Senate Passes Reauthorization Bill
Washington--The Senate last week approved by a vote of 97 to 1 a massive omnibus bill that would reauthorize $7.4 billion in education programs. Senator Jesse A. Helms, Republican of North Carolina, cast the sole vote against the bill, despite his success in attaching an amendment that would prohibit so-called "dial-a-porn" services.
A second amendment, offered by Senator Howard Metzenbaum, Democrat of Ohio, would suspend the Education Department's award of a new grant for operation of the National Center for Research in Vocational Education until an investigation of the selection process is completed. (See story on page 1.)
The "Robert T. Stafford elementary- and secondary-education improvement act," named after the retiring senator from Vermont, would extend a host of education programs through 1993 and create several new ones. The legislation, designated HR 5 to match its House counterpart, includes the Chapter 1 compensatory-education program, Chapter 2 block grants, bilingual education, impact aid, magnet-schools assistance, and many smaller programs.
Conferees are expected to begin resolving differences between the House and Senate versions early next spring.

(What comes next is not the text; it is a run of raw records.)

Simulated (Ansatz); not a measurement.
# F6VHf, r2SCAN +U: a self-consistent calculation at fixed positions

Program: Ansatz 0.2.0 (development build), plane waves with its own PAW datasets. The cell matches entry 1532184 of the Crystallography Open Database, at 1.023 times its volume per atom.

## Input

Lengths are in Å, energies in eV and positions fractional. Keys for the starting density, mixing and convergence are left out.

The Senate vote came after four hours of largely noncombative, bipartisan oration and the adoption of nine amendments. Among them were provisions adding a new child-development program and echoing language in the House version that would force the Education Department to stop "appropriateness" reviews of National Diffusion Network projects.
The chief sponsor of the bill, Senator Claiborne Pell, Democrat of Rhode Island and chairman of the Senate's education subcommittee, delivered the first of many speeches lauding the measure and its namesake, Senator Stafford. The veteran lawmaker, a long-time ally of Mr. Pell's on education issues, is the ranking Republican on the panel.
In a statement, Secretary of Education William J. Bennett also praised provisions designed to identify and improve substandard Chapter 1 programs and to allow a larger percentage of federal funds for bilingual education to go to nontraditional, English-only programs.
Although Mr. Bennett criticized as "unnecessary" some new programs contained in the bill, he said that "[o]n the whole," the Senate measure "is a step forward for education reform."
Opposition From Helms
Mr. Helms said he opposed federal involvement in education, and he objected to a provision of the bill that would expand the National Assessment of Educational Progress to provide state-by-state comparisons of student achievement. Such comparisons, he argued, would force schools to teach to federal standards.
The "dial-a-porn" amendment would write a blanket prohibition on such services across state lines into a law that now bars "obscene or indecent communication for commercial purposes" only when it involves minors or adults who have not consented to hear it.
The amendment was approved unanimously, but Congressional sources predicted it would be dropped during the House-Senate conference on the bill, as was an identical rider Mr. Helms attached to last year's omnibus anti-drug bill.
Senator Pell offered a lengthy package of amendments, most of them technical.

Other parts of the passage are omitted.